Abramovich transferred the partial or complete ownership of trusts holding at least US$4 billion to his seven children in February 2022, shortly after the U.K. and the U.S. threatened to sanction Russian oligarchs if Russia invaded Ukraine, The Guardian reported in January.
What was unreported at the time was that two of those children –– Arkadiy, 30, and Anna, 31 –– were Lithuanian citizens when they were declared as the new beneficiaries of Abramovich’s Grano Trust Fund, which is based in the self governing U.K. dependency of Jersey.
Siena, OCCRP’s Lithuanian member center, discovered details of the transfer in data from Cyprus Confidential, an international collaboration led by ICIJ. The documents included a scan of Arkadiy’s passport, as well as passport information for Anna.
A lawyer for Abramovich did not respond to requests for comment.
The transfer took place during February and March 2022 as Russia was invading Ukraine. The U.K. and European Union sanctioned Abramovich in March.
The leaked documents suggest that Abramovich’s transfer of just over half of the Grano Trust gave Arkadiy and Anna enough money to put them on the list of the 500 richest Lithuanians released annually by the Naujienų Centras publishing group, provided the details about their citizenship had been known.
There was nothing illegal about Abramovich transferring ownership of the trust to his children. Nevertheless, Vytis Jurkonis, a political scientist based in Vilnius, said many Lithuanians may be angered at the suggestion that Abramovich’s children used the passports to help shield their father’s wealth from sanctions.
“The citizenship of the children of such an oligarch should have been on the radar of several institutions,” Jurkonis told Siena.
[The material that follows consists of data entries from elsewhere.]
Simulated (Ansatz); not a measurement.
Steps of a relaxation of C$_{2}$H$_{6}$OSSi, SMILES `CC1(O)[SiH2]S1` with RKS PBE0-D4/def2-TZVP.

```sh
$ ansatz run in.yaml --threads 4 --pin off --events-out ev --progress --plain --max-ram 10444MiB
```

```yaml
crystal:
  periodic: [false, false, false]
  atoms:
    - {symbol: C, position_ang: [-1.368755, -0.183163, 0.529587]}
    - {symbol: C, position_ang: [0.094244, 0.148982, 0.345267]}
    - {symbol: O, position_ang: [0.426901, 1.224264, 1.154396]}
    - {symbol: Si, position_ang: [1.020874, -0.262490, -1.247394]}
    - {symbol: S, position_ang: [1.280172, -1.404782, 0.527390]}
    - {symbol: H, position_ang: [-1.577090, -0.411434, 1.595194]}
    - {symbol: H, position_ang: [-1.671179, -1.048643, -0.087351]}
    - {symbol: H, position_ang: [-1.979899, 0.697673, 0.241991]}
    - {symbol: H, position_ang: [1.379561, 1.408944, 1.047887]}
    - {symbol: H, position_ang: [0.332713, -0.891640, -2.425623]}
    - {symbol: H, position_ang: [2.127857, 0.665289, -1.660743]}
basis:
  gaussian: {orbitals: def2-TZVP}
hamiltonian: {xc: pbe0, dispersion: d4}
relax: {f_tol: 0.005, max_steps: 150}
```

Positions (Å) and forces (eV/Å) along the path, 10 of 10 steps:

Lithuania is one of the E.U.’s staunchest allies of the Ukraine, and Abramovich is accused of having close ties with the regime of Russian President Vladimir Putin, he pointed out.
The government could withdraw their citizenship given the political context and the recent scandal involving Margarita Drobiazko, a former Lithuanian ice skating star in the winter Olympics, he said. After Drobiazko decided to continue performing in Russia with the war on Ukraine still ongoing, Lithuanian president Gitanas Nausėda decided to revoke her citizenship, granted exclusively for the athlete’s achievements.
“We have seen such decisions, with the sport stars, being taken based on political will. I would not exclude that the future of documents issued to these people [the Abramovich siblings] will also be under reconsideration,” Jurkonis said.
The leaked documents show that Arkadiy’s passport expired on Tuesday, and it is not known whether it has been renewed.
Lithuania’s Migration Department declined to disclose information on the citizenships of Anna and Arkadiy, citing the EU’s General Data Protection Regulation, which safeguards individual privacy.
"The fact that Roman Abramovich is well known across the world both for his activities and for being under EU sanctions does not mean his family members become public figures,” the department told Siena in an email.
Lithuania allows citizenship to be granted to the descendents of people who held it before Russia occupied the country in 1940.
Abramovich’s grandparents on his father’s side were living in Lithuania in the 1940’s, and his grandfather was among thousands of Lithuanians deported to Siberia, where he died.
In 2018, Roman Abramovich paid a surprise visit to Lithuania, and reportedly rented all of the rooms in Pacai, one of the most expensive hotels in the capital city of Vilnius. The visit sparked speculations about him likely attempting to obtain a Lithuanian passport himself.